January 2017—Every few seconds, the narrow wooden floor creaks as a group of giggling children flows through the corridors of Carnaval Play & Learn, an after-school and summer program in the city of Zarqa, located to the northeast of the capital city Amman. Each laugh and slam of the door is music to Eman Awamleh’s ears, a mother who founded this one-of-a-kind center in Jordan.
After spending weeks searching, to no avail, for a program that combines fun, constructive and creative learning for her 2-year-old son, Yanal, Awamleh decided to design her own curriculum. “I quickly grew frustrated,” she says. “All the centers were either too expensive or didn’t offer what I was looking for. Plus, all the content that I found online was in English and I knew it just wasn’t the right fit.”
Her friends quickly noticed how effective her curriculum was and started sending their children to her house after school and on weekends. Soon, Awamleh began to freelance, teaching the program as an extracurricular activity in various private schools around Amman before signing annual contracts with them.
Things were moving quickly for Awamleh, but her own community clearly lacked a program like hers, so she knew she had to open her own center in Zarqa. Five years later, with only 20 Jordanian dinars and the ability to launch a Facebook page, Awamleh laid the foundation for what would become Carnaval Play & Learn.
Awamleh had gained enough popularity through social media over the years to apply for a small business grant from USAID’s Local Enterprise Support Project to open up a center that not only benefits youth, but the entire community.
Carnaval officially opened in April 2016 in Zarqa. According to Awamleh, Zarqa is very industrial and underserved when it comes to recreational activities for children of all ages, as day care centers are the only available option for toddlers, leaving older children with no place to go for after-school or summer programs.

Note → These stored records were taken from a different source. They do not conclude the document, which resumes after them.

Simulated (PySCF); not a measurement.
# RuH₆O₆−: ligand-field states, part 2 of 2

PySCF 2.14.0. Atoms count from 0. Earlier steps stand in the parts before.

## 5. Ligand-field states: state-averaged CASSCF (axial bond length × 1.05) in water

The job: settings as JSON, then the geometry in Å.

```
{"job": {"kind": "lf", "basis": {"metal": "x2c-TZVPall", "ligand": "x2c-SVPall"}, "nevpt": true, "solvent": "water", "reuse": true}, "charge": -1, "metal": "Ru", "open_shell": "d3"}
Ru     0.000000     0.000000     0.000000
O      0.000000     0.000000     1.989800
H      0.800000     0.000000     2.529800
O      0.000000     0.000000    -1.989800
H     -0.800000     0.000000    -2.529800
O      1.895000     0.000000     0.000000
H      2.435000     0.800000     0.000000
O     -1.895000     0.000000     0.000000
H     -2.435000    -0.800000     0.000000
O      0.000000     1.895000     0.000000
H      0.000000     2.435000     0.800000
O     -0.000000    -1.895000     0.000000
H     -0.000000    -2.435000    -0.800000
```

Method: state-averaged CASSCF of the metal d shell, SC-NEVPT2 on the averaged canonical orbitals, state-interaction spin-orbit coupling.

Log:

Awamleh believes that creative and imaginative play is a natural way for children to learn about the world around them. Her idea was simple: provide a center that teaches children critical and creative thinking and fosters intellectual curiosity through fun activities. It is not unusual to see little kids dressed up as princesses and pirates, while others climb up a small rock wall.
Carnaval is not just a place that offers an exceptional learning opportunity for children—it employs around 20 women and students, allowing them to become active in the economy. It also gives adults the chance to develop skills that can be turned into careers such as drawing, handicrafts and fashion design.
“We encourage stay-at-home mothers to come to the center to take a course,” says Awamleh. “We provide them with all the supplies, and build the schedule around their times of availability with incredibly easy payment terms. And the best part is that their children have a safe place to spend time in while they’re taking their lesson.”
Some parents even make a 30-minute trip daily to drop off their kids at the center. “We try to give children an experience that’s unlike anything they’ve ever seen—something they’ll never learn and experience in school or from television,” adds Awamleh.
Since 2015, USAID’s Local Enterprise Support Project in Jordan has facilitated 83 grants totaling $7.4 million to support the growth of small businesses and improve the long-term economic development of underserved communities. The five-year project began in December 2013.